TORONTO (Reuters) - The Canadian Auto Workers union (CAW) is calling on the Canadian government to investigate international mining giant Xstrata‘s, plans to close its copper and zinc metallurgical plants at Timmins Kidd in northern Ontario.
While a mine and concentrator at the site will continue to operate, the plan to shut down the metallurgical plants on May 1 will result in about 670 job cuts. Xstrata currently plans to shift production from Kidd to smelters and refineries in Quebec.
The union is calling on the Canadian federal and provincial governments to investigate Xstrata’s move.
“Should this investigation conclude that Xstrata has little reason to close the Timmins site, both levels of government must force Xstrata to divest their Timmins assets,” the CAW said in a statement.
Last year, the Canadian government took U.S. Steel to court over production cutbacks at its Hamilton, Ontario-based Stelco subsidiary. A court ruling in the matter is expected shortly.

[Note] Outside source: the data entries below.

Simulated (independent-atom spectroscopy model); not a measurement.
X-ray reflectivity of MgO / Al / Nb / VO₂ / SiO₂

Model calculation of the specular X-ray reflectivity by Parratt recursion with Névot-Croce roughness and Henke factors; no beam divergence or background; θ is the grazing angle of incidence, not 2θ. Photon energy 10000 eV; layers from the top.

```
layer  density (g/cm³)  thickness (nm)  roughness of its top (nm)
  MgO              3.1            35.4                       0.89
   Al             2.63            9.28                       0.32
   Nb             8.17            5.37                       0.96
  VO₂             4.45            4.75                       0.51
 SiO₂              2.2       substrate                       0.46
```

According to the Investment Canada Act, the government has the power to review a foreign company’s investment in Canada and determine whether it varies from the original application and still results in a “net benefit” to Canada.
If this is not the case, the federal government can take legal action against the company to remedy the situation, or even force it to sell some of its assets.
The union is calling on the government to enforce a moratorium on the proposed plant closures until the matter is fully investigated.
However, Canada Industry Minister Tony Clement said in December that Xstrata’s decision to close Kidd did not violate any federal investment agreements, and a ministry spokesman reiterated that point on Monday.
“While Xstrata did make public a commitment related to employment in 2006, this commitment has expired and the Investment Canada Act is no longer a factor here,” said Erik Waddell, Clement’s director of communications.
A spokesman for the company was not available for comment.
Earlier on Monday, Xstrata announced plans to reinstate dividends, reflecting a growing confidence in the strength of commodities demand and its own finances.
CAW-represented workers at Xstrata’s Sudbury mining operations only last week agreed to a new three-year labor contract, after frantic last-minute bargaining averted a strike.